Wednesday, October 15, 2008

A Love Story: Based on True Events

Here is my video. The idea started sometime last year when I was working at the Iowa City Senior Center and simultaneously reading Alain de Botton's book On Love. I started out with a very large idea. I wanted to interview all sorts of people about their relationships and create a documentary. That idea will take more time then I have so at the moment, I'm creating my own little love story. My video is meant to be very abstract. I wanted the man and the woman to be nondescript. I wanted everyone to be able to relate to the words that came out of the "couples" mouths. I wrote a script of common things said in relationships. They are things that I have said and have been said to me. What I've realized in this process is that everybody can identify with these phrases, making the words of love and perhaps even the feeling itself common. No one wants to feel like their relationship is common or indispensable, but so often they are. This video might be uncomfortable for many some to watch. Highlighting love in throw away sentences in such a throw away manner makes things look redundant and perhaps pointless.but we all keep searching for it.

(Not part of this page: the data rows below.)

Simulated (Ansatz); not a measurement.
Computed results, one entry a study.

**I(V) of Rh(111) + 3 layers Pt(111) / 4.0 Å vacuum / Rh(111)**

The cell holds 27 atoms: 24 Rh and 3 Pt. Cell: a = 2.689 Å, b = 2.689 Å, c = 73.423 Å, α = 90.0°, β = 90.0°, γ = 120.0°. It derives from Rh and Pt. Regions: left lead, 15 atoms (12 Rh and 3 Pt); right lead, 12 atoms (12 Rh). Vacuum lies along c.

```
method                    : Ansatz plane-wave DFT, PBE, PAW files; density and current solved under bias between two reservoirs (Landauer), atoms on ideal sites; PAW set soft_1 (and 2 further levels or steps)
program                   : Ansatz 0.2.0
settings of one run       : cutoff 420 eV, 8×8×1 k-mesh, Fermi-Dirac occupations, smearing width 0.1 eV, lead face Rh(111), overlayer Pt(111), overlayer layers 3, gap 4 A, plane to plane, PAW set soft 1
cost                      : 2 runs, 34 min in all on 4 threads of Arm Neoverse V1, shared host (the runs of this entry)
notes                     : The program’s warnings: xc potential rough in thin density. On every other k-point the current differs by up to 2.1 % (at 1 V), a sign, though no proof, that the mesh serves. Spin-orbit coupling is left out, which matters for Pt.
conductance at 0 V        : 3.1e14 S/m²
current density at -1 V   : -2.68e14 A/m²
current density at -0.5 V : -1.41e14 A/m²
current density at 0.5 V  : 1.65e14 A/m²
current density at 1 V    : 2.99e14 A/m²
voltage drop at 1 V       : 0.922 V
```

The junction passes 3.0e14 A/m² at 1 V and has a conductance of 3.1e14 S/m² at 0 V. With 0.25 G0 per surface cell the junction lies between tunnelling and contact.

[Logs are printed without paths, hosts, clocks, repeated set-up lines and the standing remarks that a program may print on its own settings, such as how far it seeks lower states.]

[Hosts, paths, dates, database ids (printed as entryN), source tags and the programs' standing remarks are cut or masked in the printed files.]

 These are just my musings. Feel free to add to the conversation. I come from a divorced family and my parents have both gone through a series of unhappy relationships. Watching that sort of love and destruction definitely takes it toll on the thought of "love" verse marriage and functionality. 

I'm going to continue on with this project, adding in more men and seeing where they lead me. I use what I hear and I have no set directions as to how this little love story will turn out. But I am still the filter so ultimately, I make what I believe.

Final questions: How are relationships different and special if we all say the same things? And, how do we create special meaning in a territory so vastly constructed by media and tradition?

Done and done.


Chris Annis said...

I feel that your piece brought up a lot unspoken feelings between couples. It draws a dichotomy between spoken and unspoken vernacular that we utilize in our everyday lives.

meg f. said...

After reading your comments from the blog, your project became more clear. As for your final question... I think couples differ with the use of emotion. There are only soo many words to pronounce what you feel, however there are countless emotions which differ from couple to couple.